The
Trinidad Guardian
Port
Spain
Petroleumworld.com
03 19 06
Alcoa
submitted a certificate of environmental clearance (CEC) to
the Environmental Management Agency for its proposed 341,000
metric tonne per year Chatham aluminium smelter last Thursday.
Highlights
of the CEC application, which was signed by Alcoa executive
Randy Overbey and local attorney Steve Myers, include:
The total
proposed investment in the smelter, which will be 100 per cent
Alcoa-owned, will be about US$1.5 billion ($9 billion);
Construction
is intended to begin in 2007 with production start date between
late 2008 and early 2009;
The ownership
of the 600 hectare land allocated for the Chatham industrial
estate will remain with the National Energy Corporation. Only
approximately 200 hectares of this total 600 hectares will be
cleared for the smelter and associated facilities.
Only 200
hectares (494 acres) of the total estate will be leased to Alcoa
and cleared for the construction and operation of the aluminium
smelter and associated facilities; It will be left as natural
vegetation or utilised for such purposes as conservation, advanced
agriculture/horticulture, ecological education.
The remaining
400 hectares (988 acres) will be developed in keeping with the
“smelter in the park” concept after consultation
with appropriate government agencies and neighbouring communities.
It will be left as natural vegetation or utilised for such purposes
as conservation, advanced agriculture/horticulture, ecological
education or beekeeping;
Alcoa proposes
to construct a 341,000 mt (approximate) aluminium smelter, anode
production facilities, and intermediate/downstream fabricating
facility.
The aluminium
smelter will utilise state-of-the-art air emission control systems,
institute processes to reduce/eliminate process wastewater discharges
and implement programmes to reduce/recycle/minimise solid waste
generation and disposal. Ambient air quality will be monitored
at site boundaries and publicly reported.
For fluoride
emissions, the level will be three times more stringent than
the current US standard. Exposures will be controlled to levels
that are safe for employee and community health and the environment.
A waste
stream of spent potlining (SPL), from the aluminium smelting
process, will be generated from about the fifth year of operation.

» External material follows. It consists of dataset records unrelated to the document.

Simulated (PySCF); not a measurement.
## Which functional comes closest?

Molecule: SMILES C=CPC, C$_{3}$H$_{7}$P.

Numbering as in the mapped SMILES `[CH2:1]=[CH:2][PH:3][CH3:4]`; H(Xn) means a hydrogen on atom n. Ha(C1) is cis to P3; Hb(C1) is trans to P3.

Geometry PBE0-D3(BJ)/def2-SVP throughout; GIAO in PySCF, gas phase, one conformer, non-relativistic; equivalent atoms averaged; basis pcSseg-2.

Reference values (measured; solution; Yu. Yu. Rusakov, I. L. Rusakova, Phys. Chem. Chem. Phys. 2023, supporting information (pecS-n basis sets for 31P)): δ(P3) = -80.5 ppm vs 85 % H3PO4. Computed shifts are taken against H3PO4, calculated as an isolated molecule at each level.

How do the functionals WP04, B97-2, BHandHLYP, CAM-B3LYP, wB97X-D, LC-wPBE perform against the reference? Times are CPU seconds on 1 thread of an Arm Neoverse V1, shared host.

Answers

It will not be landfilled in T&T. It will be reused/recycled
utilising the best available technology at that time.
In the absence
of a constructive process for recycling in T&T, spent potlining
will be shipped out of the country for reprocessing elsewhere.
A natural
gas fired power facility with the capacity to continuously supply
approximately 580 MW of electricity to the smelting facility
will also be constructed.
Separate
CEC applications will be submitted for a port facility and power
station which may require coastline stabilisation/alteration.